CHARLES FREDERICK GURNEY MASTERMAN (1873-1927) AND THE CHESTERTON DEDICATION


Charlie Masterman was a grandson of my 3x great uncle Thomas Gurney. A biography of him by Eric Hopkins published in 1999 is subtitled The Splendid Failure, which is a bit harsh! If he didn’t fulfill all of his huge potential as a politician and author, he certainly accomplished more than most men.

Charles Frederick Gurney Masterman (1873-1927)

I wouldn’t dream of attempting to cover his whole life in a single post here, or even just the achievements of his political or journalistic careers. He was an occasional MP from 1906, in and out of Parliament and even Government on a regular basis only because he was unable to find a safe Liberal seat. (There were still such things before the First World War, before the foundation of the Labour Party.)

At the outbreak of the war he was serving as Financial Secretary to the Treasury, but with a background in journalism he was appointed as head of the new War Propaganda Bureau. One of his successes there was the introduction of the concept of the War Artist. In the last two years of the war he sent more than ninety artists to make a visual record of events in Europe. Although there were limitations on what they could exhibit during the war, they were given a fairly free hand in what and where they could paint. The long term legacy of the artists, who included Stanley Spencer, Paul Nash and Augustus John, is an important one.

We Are Making A New World (1918)
Paul Nash’s ironic title for a painting of No Man’s Land

Charlie’s first move at the Bureau was to recruit Britain’s most talented writers to the cause, among them H.G. Wells, Sir Arthur Conan Doyle and John Buchan (coincidentally a distant relative by marriage). Again, they were given pretty free rein in their written discourses on the war. Masterman took the view that as long as their facts were accurate, the facts spoke for themselves and that the public would be able to make up its own mind. Other disagreed, arguing that (as one writer put it), “the allied case should be as vociferously and as duplicitously made as the German [one].”

Under Masterman’s direction, “over two million books in seventeen languages were published in the first two years of the war, almost entirely without the readers’ knowledge that these were sponsored by the British government.”

Charles Masterman himself had literary aspirations. He had been editor of the literary review Granta while at Cambridge in the 1890s; in the early 20th century he was the literary editor of the Daily News; and before entering politics he had published several impassioned books about the social state of the country notably 1909’s Condition of England. Many of the writers whom her recruited for propaganda purposes were already acquaintances or even friends.

Gilbert Keith Chesterton (1874-1836)
photographed in 1905 by Alvin Langdon Coburn

G.K. Chesterton was one such. Perhaps it was Masterman’s 1909 book which brought the two liberal thinkers together although it feels as if they were older friends than that. In 1910, Chesterton dedicated his new book What’s Wrong With The World to his friend with a lengthy and humorous introduction “to C.F.G. Masterman, M.P. – My Dear Charles.”

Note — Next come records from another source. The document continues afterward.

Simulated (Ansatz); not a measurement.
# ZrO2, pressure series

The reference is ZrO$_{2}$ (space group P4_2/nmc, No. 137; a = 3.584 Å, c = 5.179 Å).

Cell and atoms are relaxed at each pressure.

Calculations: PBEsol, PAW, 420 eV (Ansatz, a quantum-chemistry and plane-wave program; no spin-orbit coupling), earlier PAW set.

It’s a delightful few hundred words, packed with the Chesterton wit. It begins with smut: “I originally called this book What Is Wrong [and a] number of social misunderstandings arose from the use of the title. Many a mild lady visitor opened her eyes when I remarked casually, “I have been doing What Is Wrong all this morning.” And one minister of religion moved quite sharply when I told him … that I had to run upstairs and do what was wrong, but should be down again in a minute.”

Chesterton goes on to praise the writing of Masterman, “one who has recorded two or three of the really impressive visions of the moving millions of England, You are the only man alive who can make the map of England crawl with life.” In addressing the reason for dedicating the book to Charlie, he writes, “I do it because I think you politicians are none the worse for a few inconvenient ideals; but more because you will recognise the many arguments we have had. And perhaps you will agree that the thread of comradeship and conversation must be protected because it is so frivolous. It is exactly because argument is idle that men must take it seriously; for when  shall we have so delightful a difference again? But most of all I offer it to you because there exists not only comradeship, but a very different thing, called friendship; an agreement under all the arguments and a thread which, please God, will never break.”

Dust jacket for Walter S. Masterman’s The Wrong Letter
the US edition published by Dutton in 1926

That bond of friendship was strong enough for Chesterton to write another preface 20 years later, for the first pulp fiction novel by Charlie’s brother Walter S. Masterman. Chesterton, who as author of the Father Brown mysteries was no mean crimewriter himself, is again lavish in his admiration, finding (if I’m honest) far more than I did to praise about the new novelist’s first faltering steps in fiction. Walter definitely got better with practice!

I had the very great pleasure of speaking to Charlie’s son last year, and of sending him a copy of the Chesterton dedication to his father which he had never seen. Were Charlie my own father, I would be as proud as anything for him to have such a friendship as Chesterton’s.